Ship hydrodynamics and autonomy
Shipping is essential to the world’s imports and exports, with over 90% of global trade being transported by sea. Despite its importance, shipping is lagging behind in terms of efficiency, safety, and cost-effectiveness. However, in the next 20 years, autonomous ships have the potential to change the game, bringing gains in efficiency, improved safety, lower costs, and a smaller environmental impact.
The goal of this project is to create an efficient and safe autonomous shipping system. We will develop decision systems and onshore control stations to support the design and operation of unmanned cargo ships. By blending observations, numerical models, virtual reality, and machine learning, we will create algorithms for unassisted navigation and integrate them into an advanced ship simulator platform. This platform will be able to respond to environmental conditions and optimize sea freight transport capabilities. The outcome of this project will allow for the integration of automated controls in ships, including remote control capabilities, which will support Australia’s transition towards a thriving autonomous shipping industry, bringing improvements in reliability, efficiency, productivity, and safety.
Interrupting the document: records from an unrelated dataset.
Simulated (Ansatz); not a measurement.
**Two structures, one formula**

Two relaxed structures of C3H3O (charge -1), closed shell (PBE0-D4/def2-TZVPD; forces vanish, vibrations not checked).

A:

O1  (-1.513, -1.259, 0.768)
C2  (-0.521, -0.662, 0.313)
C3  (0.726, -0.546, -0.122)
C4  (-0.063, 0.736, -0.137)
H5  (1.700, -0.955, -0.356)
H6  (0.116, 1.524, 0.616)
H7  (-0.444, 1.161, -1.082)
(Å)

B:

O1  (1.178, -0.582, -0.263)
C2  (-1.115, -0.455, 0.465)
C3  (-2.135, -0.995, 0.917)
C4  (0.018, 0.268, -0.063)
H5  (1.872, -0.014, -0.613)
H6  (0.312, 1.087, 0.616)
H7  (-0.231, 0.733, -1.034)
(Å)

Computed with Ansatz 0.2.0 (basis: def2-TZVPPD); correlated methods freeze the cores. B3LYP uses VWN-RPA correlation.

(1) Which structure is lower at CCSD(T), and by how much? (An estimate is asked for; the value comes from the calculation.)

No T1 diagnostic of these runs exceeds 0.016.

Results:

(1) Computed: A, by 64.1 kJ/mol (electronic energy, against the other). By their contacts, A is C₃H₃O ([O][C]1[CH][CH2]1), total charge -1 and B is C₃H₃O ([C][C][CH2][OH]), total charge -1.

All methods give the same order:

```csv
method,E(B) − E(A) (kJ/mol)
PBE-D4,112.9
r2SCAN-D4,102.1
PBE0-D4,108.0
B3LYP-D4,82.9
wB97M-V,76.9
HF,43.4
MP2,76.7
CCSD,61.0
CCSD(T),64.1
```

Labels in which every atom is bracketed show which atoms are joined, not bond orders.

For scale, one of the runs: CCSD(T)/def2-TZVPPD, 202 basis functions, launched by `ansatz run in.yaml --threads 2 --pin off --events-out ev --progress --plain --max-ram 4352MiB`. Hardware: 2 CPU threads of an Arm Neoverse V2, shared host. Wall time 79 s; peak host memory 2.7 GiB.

Cutting-edge research in ship stability and safety aims to address the limitations of current methods in assessing ship response to realistic and hazardous sea states. Traditional approaches simplify the environmental forcing by neglecting the complexity of the sea state, which can lead to inaccurate assessments of ship stability. Recent research has demonstrated that more realistic environmental forcing means more precise assessment of ship response and structural integrity. However, there is a lack of model capabilities to enable a robust assessment of ship stability in realistic sea states, including hazardous (nonlinear) conditions. To bridge this gap, the cutting-edge research proposes a paradigm shift in marine hydrodynamics, leveraging advanced numerical models and innovative virtual reality (VR) technology to bring together human and machine perspectives, unlocking the ability to evaluate ship stability in a completely new fashion. The goal is to develop a comprehensive and accurate assessment of ship stability, paving the way for safer and more efficient navigation.
Moving Towards Autonomous Shipping
The shipping industry is rapidly evolving with the advent of autonomous decision systems and artificial intelligence that have the capability to acquire and digest large amounts of data produced by electronic sensors onboard unmanned vessels. However, the implementation of environmental conditions in autonomous navigation algorithms is crucial for maintaining stability and avoiding accidents, but has not yet been realized. In addition, while VR technology is used to train sailors to manoeuvre ships in confined spaces and high traffic conditions, these platforms do not accurately account for environmental conditions and their impact on human-machine interaction. This is an area where the University of Melbourne, in collaboration with Pivot Maritime, aims to make significant contributions by proposing a paradigm shift in marine hydrodynamics. This will bring together human and machine perspectives to evaluate ship stability and avoid accidents. By combining machine learning techniques and innovative VR technology, the research aims to develop high-fidelity computational fluid dynamics models that can predict ship motion accurately and account for environmental factors, thereby minimizing the risk of instability, structural failure, loss of buoyancy, and damage to cargo.
Optimizing Sea Freight Transport Capabilities
The optimization of sea freight transport capabilities requires continuous advancements in smart ship technology. The integration of artificial intelligence and autonomous decision-making systems with onboard electronic sensors, such as cameras, sonars, and marine radars, has allowed for real-time detection of obstacles and impediments to navigation. However, the focus of the technology so far has been on object detection and collision avoidance, with environmental conditions crucial for maintaining ship stability yet to be fully implemented in autonomous navigation algorithms. Additionally, while virtual reality (VR) technology has provided a platform for training sailors in high-traffic and narrow navigation conditions, standard hardware limitations prevent training in hazardous environments where sudden loss of stability can cause significant damage. To address these challenges, this project aims to integrate advanced modelling capabilities with innovative technologies to evaluate ship stability from both human and machine perspectives, with the ultimate goal of enhancing the national and international standing of the Australian maritime industry.